Why European Stock Markets Are The Place To Be

If a picture tells a thousand words, then can numbers dispel a thousand lies?

For months I have been saying that the global economy — in particular, Europe — is far, far healthier than the media has been reporting. And now a slew of numbers are starting to arrive that prove my point. The upshot tells you that European stock markets are the place to be as an investor in 2015.

I had this view confirmed  on European stock markets from an email I receive every morning from my European brokerage firm. This email simply catalogs various numerical data from various economies and stock markets around key parts of the world.

As I scanned the numbers, I quickly realized that, one after the other, they were proving the point I’ve been making all these months. They undermined all the Sturm und Drang that the media and the economists have been feeding us in what I can only assume is a quest to makes us think America is surging while the rest of the world is sinking. But it’s all been a whitewash.

Consider some plot points in this story:

  • Commodity prices as tracked by Australia New Zealand Bank rose 1.9% for February, nearly double their pace from a year ago … a sign of inflation rather than the overhyped deflation we continually hear about in the U.S. and Europe.
  • Building permits in Australia rose 7.9% in January, far in excess of the 2.8% decline from a year ago and well ahead of economists’ expectations of a 1.8% decline for the month.
  • European retail sales rose 5.3% for January, making fools of the economists who predicted tepid growth of just 2.7%.
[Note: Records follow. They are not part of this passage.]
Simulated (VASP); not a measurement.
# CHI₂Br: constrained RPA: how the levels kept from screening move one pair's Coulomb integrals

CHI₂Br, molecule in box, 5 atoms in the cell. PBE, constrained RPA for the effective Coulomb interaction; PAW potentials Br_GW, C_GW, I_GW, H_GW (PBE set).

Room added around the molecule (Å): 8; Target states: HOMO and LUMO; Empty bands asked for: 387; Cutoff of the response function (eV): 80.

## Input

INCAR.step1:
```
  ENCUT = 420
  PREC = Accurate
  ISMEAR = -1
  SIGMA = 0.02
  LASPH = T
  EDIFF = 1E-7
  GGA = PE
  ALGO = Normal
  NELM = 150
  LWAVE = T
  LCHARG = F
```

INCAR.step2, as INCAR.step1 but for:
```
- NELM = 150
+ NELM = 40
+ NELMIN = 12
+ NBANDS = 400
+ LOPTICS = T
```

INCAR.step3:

The data points keep going, though I won’t bore you with a bunch of numbers. I’ll just tell you that Swiss economic growth came in faster than expected; that unemployment in the euro zone was far better than expected, while euro zone growth has accelerated; that Canadian GDP was stronger than forecast; that Spain’s unemployment rate is falling and its economy is expanding faster than predicted; that the risk of deflation is now falling in Europe; that German labor unions are winning big pay raises, an indication of wage pressures, which only arise when economies are improving at a fundamental level; that the economy of Portugal, one of the much-maligned PIIGS nations during the European debt crisis, has returned to positive growth.